Belfast Telegraph

Plea for discretionary order care

The number of low-level offences which are not prosecuted in Northern Ireland has been much higher than expected, inspectors said.

Around 13,000 discretionary disposals a year were given for traffic and similar infringements by PSNI officers to avoid court proceedings. However a driver who turned across an oncoming vehicle was given one despite a passenger having to be cut free, according to a policing watchdog.

Brendan McGuigan, chief inspector of criminal justice in Northern Ireland, said discretion should be applied consistently but added the vast majority of cases were appropriate.

"When used in a judicious manner, discretion is an important building block in establishing police legitimacy and assists in the delivery of faster, fairer, justice for victims and offenders while freeing the courts to focus on more serious matters.

"But with great power comes great responsibility. It is therefore imperative the PSNI works to ensure individual officers throughout Northern Ireland apply discretion in an equitable, consistent manner that is in keeping with the ethos and parameters of the initiative."

Discretionary disposals were introduced from 2010. The report - Police Use of Discretion Incorporating Penalty Notices - from Criminal Justice Inspection Northern Ireland said t hey comprise on average 38% of total disposals by alternative methods for road traffic offences.

The Policing Board expected that the number of discretionary disposals issued annually would be around 3,000 but actually averaged around 13,000.

The disparity was inflated by the addition of other offences to disposals regime. The like for like comparison is around 4,000 per year, a quarter above the original estimate.

Prosecutors have indicated a marked improvement in the administration of the disposals but highlighted one case.

A driver attempted a right-hand turn across the other's path; one vehicle was completely written-off, a passenger had to be cut free and the fire service and paramedics attended.

The driver was given a disposal although he had previously received the same sanction during the previous year for driving whilst using a mobile telephone.

The PSNI had checked the circumstances of this incident and concluded that its use was warranted.

In other instances it was found that the cases appeared unsuitable for discretion because of previous offences committed by the alleged offenders. An instance of tendering counterfeit currency and an apparent domestic incident had also been dealt with using discretion.

The report said: "The use of discretion undoubtedly belongs to the stable of 'faster, fairer justice', but requires effective supervision to ensure the risks associated with its application are minimised."

One recommendation included that recording the decision making process employed by officers in choosing a means of disposal would increase public confidence and mitigate the risk of inappropriate use by officers.

Mr McGuigan said discretion is one of the most powerful tools available to officers in Northern Ireland, is commonplace in many jurisdictions and viewed as a valuable extension to the formal criminal justice system. Inspectors have recommended that the PSNI and PPS should review the governance and management of all disposals not considered by prosecutors.

Superintendent Tim Mairs said he was committed to acting on areas recommended for improvement.

"We acknowledge that the use of discretionary disposals for dealing with minor crimes must be responsible and complement the role of the PPS as the prosecuting authority in Northern Ireland.

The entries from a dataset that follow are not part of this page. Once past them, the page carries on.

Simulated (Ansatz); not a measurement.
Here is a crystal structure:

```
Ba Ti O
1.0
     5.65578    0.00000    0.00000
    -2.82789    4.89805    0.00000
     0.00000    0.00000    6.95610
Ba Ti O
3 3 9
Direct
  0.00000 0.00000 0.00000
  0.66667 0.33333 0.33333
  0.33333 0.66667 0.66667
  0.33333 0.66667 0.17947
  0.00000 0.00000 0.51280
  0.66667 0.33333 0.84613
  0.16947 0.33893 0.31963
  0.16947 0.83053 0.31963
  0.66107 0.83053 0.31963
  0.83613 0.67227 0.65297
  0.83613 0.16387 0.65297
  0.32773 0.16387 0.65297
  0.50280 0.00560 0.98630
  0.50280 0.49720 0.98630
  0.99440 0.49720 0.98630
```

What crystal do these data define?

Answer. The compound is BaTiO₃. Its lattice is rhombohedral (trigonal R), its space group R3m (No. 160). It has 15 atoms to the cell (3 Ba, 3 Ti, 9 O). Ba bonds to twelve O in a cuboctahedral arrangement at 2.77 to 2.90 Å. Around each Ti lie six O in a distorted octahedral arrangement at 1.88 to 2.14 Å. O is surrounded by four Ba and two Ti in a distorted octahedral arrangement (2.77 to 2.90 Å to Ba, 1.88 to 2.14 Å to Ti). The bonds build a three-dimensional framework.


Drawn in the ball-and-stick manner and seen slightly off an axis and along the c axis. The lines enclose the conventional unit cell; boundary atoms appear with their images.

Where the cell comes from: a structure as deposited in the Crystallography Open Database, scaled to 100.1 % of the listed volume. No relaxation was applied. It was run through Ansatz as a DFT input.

"As such, we are working with the PPS to enhance existing joint quality assurance processes to provide confidence to partners and the community that this essential process is used to the benefit of victims, suspects and the community."

Senior assistant director of the PPS Stephen Herron said it supported non-prosecutorial disposals as a proportionate, effective and speedy response to low-level offending.

"The PPS is fully committed to continue to work with PSNI to improve the management of non-PPS disposals, with the aim of ensuring greater visibility and appropriate use of such alternatives to prosecution.

"We are also working with PSNI to develop clear guidance for officers to ensure discretion is applied as consistently as possible."